What does a critical race theorist call a black man with a Ph.D.?

What does a critical race theorist call a black man with a Ph.D.?

Malcolm X asked two generations ago: ““What does the white man call a black man with a PhD?” His response? “A nigger with a PhD.” In this frame Malcolm X was repeating objectively the state of affairs in American society at the time. Visible black ancestry marked someone as black, and other social variables were irrelevant (as opposed to the case in Latin America, where people with visible black ancestry could still self-identify with the majority non-black culture, such as Vicente Guerrero). This was important for Malcolm X because his mother was half-white. Despite his white ancestry he was a black nationalist, an eminently coherent position in America at the time.

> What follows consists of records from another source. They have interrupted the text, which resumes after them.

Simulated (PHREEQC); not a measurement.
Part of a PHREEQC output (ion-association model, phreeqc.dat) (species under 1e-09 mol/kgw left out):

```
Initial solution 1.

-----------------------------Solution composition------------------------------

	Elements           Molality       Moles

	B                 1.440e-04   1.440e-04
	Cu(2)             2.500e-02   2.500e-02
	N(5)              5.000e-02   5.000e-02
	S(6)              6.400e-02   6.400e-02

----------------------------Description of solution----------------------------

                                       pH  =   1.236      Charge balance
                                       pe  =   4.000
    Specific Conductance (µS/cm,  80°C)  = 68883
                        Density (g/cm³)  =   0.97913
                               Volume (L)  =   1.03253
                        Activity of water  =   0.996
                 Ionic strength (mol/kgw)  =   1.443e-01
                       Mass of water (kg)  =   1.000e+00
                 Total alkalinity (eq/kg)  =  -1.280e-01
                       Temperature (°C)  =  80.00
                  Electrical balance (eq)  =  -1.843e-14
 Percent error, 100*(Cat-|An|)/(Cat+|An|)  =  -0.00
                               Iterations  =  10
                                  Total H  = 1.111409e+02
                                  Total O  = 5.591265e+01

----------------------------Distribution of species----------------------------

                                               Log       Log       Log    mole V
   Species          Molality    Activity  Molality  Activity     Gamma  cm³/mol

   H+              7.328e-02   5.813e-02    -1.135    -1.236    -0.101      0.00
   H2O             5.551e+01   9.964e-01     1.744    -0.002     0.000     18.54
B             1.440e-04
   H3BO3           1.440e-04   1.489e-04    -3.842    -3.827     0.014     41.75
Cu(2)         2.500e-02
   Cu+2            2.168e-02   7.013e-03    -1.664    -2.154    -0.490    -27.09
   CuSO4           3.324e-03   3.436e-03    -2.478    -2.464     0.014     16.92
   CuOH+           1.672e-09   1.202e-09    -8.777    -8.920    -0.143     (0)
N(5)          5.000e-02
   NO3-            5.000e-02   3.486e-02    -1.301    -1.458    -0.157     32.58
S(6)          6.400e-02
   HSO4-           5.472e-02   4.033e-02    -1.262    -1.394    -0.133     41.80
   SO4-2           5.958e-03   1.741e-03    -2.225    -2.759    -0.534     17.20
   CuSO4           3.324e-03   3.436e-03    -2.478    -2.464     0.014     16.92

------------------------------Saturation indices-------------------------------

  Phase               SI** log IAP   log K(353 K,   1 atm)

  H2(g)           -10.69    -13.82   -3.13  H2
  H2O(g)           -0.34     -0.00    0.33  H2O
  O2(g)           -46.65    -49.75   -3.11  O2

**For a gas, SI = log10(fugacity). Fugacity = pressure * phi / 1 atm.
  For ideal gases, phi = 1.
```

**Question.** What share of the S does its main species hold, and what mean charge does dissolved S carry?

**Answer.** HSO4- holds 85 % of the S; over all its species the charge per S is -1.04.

But this framework continues down to the present day for race hustlers, high-brow and low-brow. Amardeep Singh has a relatively balanced follow up post on Nikki Haley’s issues with identity. In it he quotes Samhita Mukhopadhyay of Feministing. Here’s a section where her manichean race popery gets the better of her:

But, at the end of the day, it is not about what we say we are–race is a structural experience, as much as it is an interpersonal one, if not more so. Having access to white culture and more money doesn’t make you white, as many sociologists have found. Haley can self-identify as white, but she has had the lived experience of a person who is not white and as a result, will never be recognized as white or have access to “whiteness,” in the political sense of the word, even if some people once in a while mistake her for white on the street.

Who is this “we” that Ms. Mukhopadhyay speaks of? I think it’s pretty clear that she speaks with the Voice, the Voice of Right Thinking People who are Grounded in Reality. Their reality. But the key point is that unlike the rate of acceleration of an object on the surface of the planet this isn’t a clear and distinct inference which plops out of empirical results in a common sense fashion. There’s a whole broader framework where words like “privilege” get thrown about in a very coherent and intelligible manner to “insiders” to this “discourse.” The purveyors of this discourse are often rhetorically highly subjectivist in their epistemology, but in practice they are quite often hegemonic and privilege their own model of the world as if it easily and cleanly maps onto the objective world. Samhita Mukhopadhyay doesn’t known Nikki Haley personally, but she doesn’t need to know Nikki Haley, she knows how Nikki Haley experienced the world, and she knows how it will impact Nikki Haley’s psychology. Her Theory tells her so.

But of course she doesn’t know squat. Even ostensibly scientific psychologists operating within a positivist understanding of the world would be cautious about inferring from a model of the mind onto one individual. The reality of the matter is that Samhita Mukhopadhyay and her fellow travelers have an internally consistent theory of the world, and like the Marxists of yore are quite impervious to falsification. Nikki Haley’s own report of her own mental states would do nothing to perturb them, she would simply be assumed to have false consciousness. And like the armchair philosophers of the past they aren’t going to perform their own rigorous quantitative experiments or observations. They will select anecdata and scientific studies which support their theory, but the latter is clearer prior in precedence to the former.